We decided to test 4 programs at Nueva today
1) The puppet with 1 movable limb and also face capture. The program starts out by having the kids take a picture of their face. Then a new puppet appears on the screen with their face.
2) The tile game. Flip the tiles to play the music
3) Physics game 1: Click on the screen to make silver particles appear on screen. Then the particles move freely around the screen. By pressing two IR-Pens a black hole is created sucking the particles in.

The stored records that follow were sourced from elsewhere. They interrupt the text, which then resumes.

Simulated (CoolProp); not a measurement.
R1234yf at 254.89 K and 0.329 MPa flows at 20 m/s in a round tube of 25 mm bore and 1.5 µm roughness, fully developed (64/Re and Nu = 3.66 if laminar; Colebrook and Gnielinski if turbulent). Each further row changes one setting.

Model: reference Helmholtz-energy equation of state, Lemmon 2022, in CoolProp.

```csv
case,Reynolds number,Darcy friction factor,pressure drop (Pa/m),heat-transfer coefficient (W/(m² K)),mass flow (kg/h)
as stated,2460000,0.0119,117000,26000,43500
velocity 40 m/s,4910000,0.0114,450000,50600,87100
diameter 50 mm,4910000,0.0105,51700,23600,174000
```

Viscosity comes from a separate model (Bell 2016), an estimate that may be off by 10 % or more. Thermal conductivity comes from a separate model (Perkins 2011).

4) Physics game 2: Click on the screen to create nodes. The nodes are connected together with edges. The more you click the more edges/nodes appear, starting to look like a spider web. You can click on the nodes to drag the "web" around the screen.
Games we are not testing:
1) Game with objective: Find the girl by dragging the gremlin around the screen
2) Motion tween game: Point and click instead of dragging the puppet around. Click on the body then click somewhere else to move the puppet. The puppet animates while he moves to the position you clicked. We used the tween processing library to do this.
Questions to ask the kids at Nueva today
Spinning Tiles
(1) BEFORE LETTING THEM PLAY WITH THE DEMO, describe a wall of tiles that flip when you brush by them, and ask them to visualize the experience. Then let them play with the app, and ask how well the actual app reflected what they expected.
(2) Given that sounds will play with each spinning tile, was music a compelling form of feedback? Would sounds like clicks and whirs have been better?
(3) Do they wish there were more tiles?
(4) Would they prefer less tiles (i.e. like only a dozen), if each tile had a design on the back instead?
(5) More of an observation question: were the users interested in figuring out the correlation between volume/pitch and tile spin control? If the goal was to have this entertain curiosity for around 30 seconds, did it succeed?
Puppets And Stories
(1) Could the children point to a feature of the puppets that was more engaging than a normal physical doll? Does a background, or having a face on a head, connect emotionally with them?
(2) Did control of the puppet (and arms) encourage ideas for narrative or play?
(3) Taken from the two previous questions, would the users be interested in using the puppets of "them" for further activities? For example, if a magical printer could "print" out an actual doll with their face on the head, would that be interesting?
Spinning Tiles
1) What do you think should happen when you click on a tile?
2) Were the changing colors interesting? How should they respond to the tiles you're spinning?
3) Did the music make the game more fun? Did you like creating music or should we choose the music for you?
4) Did you focus more on creating shapes and patterns with the tiles or on creating interesting sounds? Why?
Physics Game 1 & 2
1) Did the games make sense?
2) How else would you want to interact with the balls and lines?
3) Can you think of ways to incorporate color, sound, animation?
4) Can you think of better ways to create black holes?
5) What should the black holes do when they capture a particle/planet?